Less than three months later, he learned he had passed the bar. Brown felt an enduring guilt that his mother never saw him become a lawyer.
"I'll never forgive myself," he said. "She would have been so proud."
The young lawyer put his career plan into action and applied to the Los Angeles County district attorney's office. He bought a dark brown sport coat and a clip-on tie for the interview.
He was greeted at the downtown criminal court building by two clean-cut-looking prosecutors. They hit it off. Then came a question.
"How do you feel about the death penalty, Ron?" one of them asked
Brown didn't consider capital punishment an effective deterrent and believed that jurors were more inclined to return death verdicts for poor black and brown defendants than for whites.
"I'm absolutely against the death penalty," he replied.
He noticed the interviewers looking at each other and sensed he had given the wrong answer.
Rejected for the job, and with student loans to pay off, Brown revised his plan.

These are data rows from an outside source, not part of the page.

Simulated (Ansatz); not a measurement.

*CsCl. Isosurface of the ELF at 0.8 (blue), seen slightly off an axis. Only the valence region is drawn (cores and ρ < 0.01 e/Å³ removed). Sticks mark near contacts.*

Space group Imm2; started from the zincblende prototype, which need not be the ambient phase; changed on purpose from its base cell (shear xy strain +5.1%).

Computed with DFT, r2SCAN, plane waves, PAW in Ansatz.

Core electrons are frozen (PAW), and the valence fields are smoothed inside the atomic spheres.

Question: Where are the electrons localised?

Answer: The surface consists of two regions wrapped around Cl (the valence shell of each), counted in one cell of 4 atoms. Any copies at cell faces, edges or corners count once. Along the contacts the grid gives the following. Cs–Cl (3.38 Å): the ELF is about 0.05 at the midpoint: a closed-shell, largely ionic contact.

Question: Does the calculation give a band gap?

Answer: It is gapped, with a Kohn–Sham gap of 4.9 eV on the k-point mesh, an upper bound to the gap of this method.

He applied to the county public defender's office, where attorneys represent defendants unable to afford their own lawyers. It would hardly be his dream job, but he figured he could gain some valuable courtroom experience for a couple of years before he tried again to become a prosecutor.
He never mentioned his desire to become a prosecutor, and he got the job.
Brown's first assignment was at the Bellflower courthouse, and he immediately stood out. He was one of only eight black lawyers in the office and the only one in southeast L.A. County. Some white defendants were wary.
He recalled one telling him over the phone, "I just want to make sure I don't get that black guy."
Brown invited the client to meet him at the courthouse to discuss his case. The man looked shocked when he arrived but never apologized.
Brown justified his defense work by telling himself that he didn't know whether his clients were guilty. If they were, perhaps they were guilty of something less serious than the charges they were facing, he reasoned.
In his first year, Brown represented a man charged with misdemeanor assault after a fight in a Cerritos shopping mall. The client had argued with another motorist over a parking space and knocked the other driver to the ground.